On 07/07/17 17:04, Dmitry Petrashko wrote:
On 7 Jul 2017, at 17:17, Maurizio Cimadamore wrote:
I understand. In our mind, 'var' is simply a way to tell the
compiler "type missing here, please fill it out" - and we'd like
to keep the type inference as orthogonal as possible from other
related semantics.
This is also how it behaves in scala if you don’t ascribe the type in
pattern. The type will be filled in by typer. Based on
http://cr.openjdk.java.net/~briangoetz/amber/pattern-match.html
<http://cr.openjdk.java.net/%7Ebriangoetz/amber/pattern-match.html>
|exprswitch(b) { case Box(var n) -> n; }; |
is equivalent to this in Scala:
|x match { case Box(n) => n; }; |
Or am I misinterpreting?
They are the same yes. What I was trying to say, is that when there's no
manifest type you seem to let 'null' in (because of the lack of
instanceof under the hood), so two similarly looking patterns have
different behavior w.r.t. nulls, which I'm not wild about (but I have
never noticed it either having used Scala :-))
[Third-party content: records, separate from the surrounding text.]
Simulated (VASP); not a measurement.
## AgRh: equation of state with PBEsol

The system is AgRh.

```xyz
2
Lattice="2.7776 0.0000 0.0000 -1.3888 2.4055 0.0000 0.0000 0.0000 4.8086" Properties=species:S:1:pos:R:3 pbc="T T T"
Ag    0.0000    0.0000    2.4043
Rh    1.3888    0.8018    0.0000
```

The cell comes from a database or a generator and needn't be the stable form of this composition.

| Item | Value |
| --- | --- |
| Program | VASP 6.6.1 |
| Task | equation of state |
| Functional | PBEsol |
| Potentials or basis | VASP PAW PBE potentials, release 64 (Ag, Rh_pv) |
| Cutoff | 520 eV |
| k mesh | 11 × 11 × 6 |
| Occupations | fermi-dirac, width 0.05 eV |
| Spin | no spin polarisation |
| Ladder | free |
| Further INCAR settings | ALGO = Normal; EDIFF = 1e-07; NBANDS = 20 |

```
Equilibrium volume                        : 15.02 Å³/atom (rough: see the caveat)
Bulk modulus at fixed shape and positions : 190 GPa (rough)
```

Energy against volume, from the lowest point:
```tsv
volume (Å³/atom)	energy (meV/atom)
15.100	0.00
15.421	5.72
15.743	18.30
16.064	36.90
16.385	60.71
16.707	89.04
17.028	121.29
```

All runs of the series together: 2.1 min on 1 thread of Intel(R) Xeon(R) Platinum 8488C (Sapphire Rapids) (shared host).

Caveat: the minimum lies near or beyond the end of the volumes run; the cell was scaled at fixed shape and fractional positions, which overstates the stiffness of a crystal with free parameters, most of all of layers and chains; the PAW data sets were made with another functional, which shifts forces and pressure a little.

In Scala, the runtime uses |instanceof| test (Option 1 in your
writeup),
while the exhaustivity checkers uses type system and assumes
absence of null (Option 2).
For generics, we issue a warning that type parameters are
unchecked.
Have you considered this option?
So, you are saying that Scala does option 1 - but it tones it a
bit down by emitting a warning (rather than an harsh error) when
generic types are found.
This seems a sensible option - the only thing I don't understand
from your description - what does Scala do for nested patterns? Is
it another instanceof? If that's the case, does it means that I
cannot match against a List whose head is null with a normal
nested type test pattern?
Scala behaves the same way for top level and nested patters:
Yep - that's what I feared :-)
I think that, basically, the differences we're seeing here is that my
claim that 'case var t' is just a shorthand for 'case T t' is not as
obvious as I thought it would have been.
In Scala var patterns and test patterns are two different things, and
treated in quite different ways (which means different null behavior).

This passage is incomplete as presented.